With interest rates still elevated, some accounts offer up to 3% APR with no conditions or lock-in periods.

  • The best interest-bearing accounts in 2026 offer between 2% and 3% APR without requiring payroll domiciliation or lock-in.
  • Unlike term deposits, these accounts maintain full liquidity: you can withdraw your money whenever you want.
  • Returns are taxed in income tax as capital income, with automatic 19% withholding.

What is an interest-bearing account and why it matters in 2026

An interest-bearing account is a current or savings account that pays interest on the balance you keep in it. Unlike a fixed-term deposit, you don't have to lock up your money: you can operate normally, make transfers, set up direct debits and still earn returns on what you have saved.

In 2026, with the European Central Bank keeping interest rates above 3%, many institutions are actively competing to attract new clients. The result: attractive offers that were previously unthinkable in traditional Spanish banking. For over a decade, zero or negative rates meant these accounts offered virtually nothing. The cycle has changed and now is a good time to take advantage of them.

The rise of digital banking has been a key factor. Entities like Revolut, Bnext, Trade Republic or MyInvestor have forced traditional banks to improve their conditions to avoid losing clients. This competition is the main reason you can now find accounts at 2.5%-3% APR with almost no conditions.

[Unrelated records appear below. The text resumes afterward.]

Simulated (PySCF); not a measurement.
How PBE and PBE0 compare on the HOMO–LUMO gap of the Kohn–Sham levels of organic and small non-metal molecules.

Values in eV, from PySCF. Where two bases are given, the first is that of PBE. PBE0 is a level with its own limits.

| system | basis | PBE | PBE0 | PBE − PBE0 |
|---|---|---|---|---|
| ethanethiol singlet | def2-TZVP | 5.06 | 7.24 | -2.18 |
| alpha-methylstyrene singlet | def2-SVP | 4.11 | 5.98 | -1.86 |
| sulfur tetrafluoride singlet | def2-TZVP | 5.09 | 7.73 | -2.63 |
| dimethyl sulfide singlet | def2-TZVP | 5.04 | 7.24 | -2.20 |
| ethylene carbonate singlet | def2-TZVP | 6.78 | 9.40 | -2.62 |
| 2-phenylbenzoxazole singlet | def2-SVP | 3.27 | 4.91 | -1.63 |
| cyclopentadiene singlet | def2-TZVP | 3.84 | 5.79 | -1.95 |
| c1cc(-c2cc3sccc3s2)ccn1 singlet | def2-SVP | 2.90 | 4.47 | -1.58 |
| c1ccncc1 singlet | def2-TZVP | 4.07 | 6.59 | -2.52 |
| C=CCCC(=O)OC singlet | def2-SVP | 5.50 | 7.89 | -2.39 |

What to look for before choosing an interest-bearing account

Not all interest-bearing accounts are the same. Some banks offer a very attractive interest rate for the first few months —sometimes the first year— and then drastically reduce or eliminate it. This practice, known as a welcome rate, is very common and can mislead you if you don't read the fine print of the contract.

The key aspects to compare are: the real APR (not the nominal rate), the maximum remunerated balance (many accounts only remunerate up to €30,000 or €50,000), the conditions to access the advertised rate (payroll domiciliation, minimum number of direct debits, card use), the minimum lock-in and maintenance fees. An account that seems profitable can become neutral if it charges a monthly fee of €5.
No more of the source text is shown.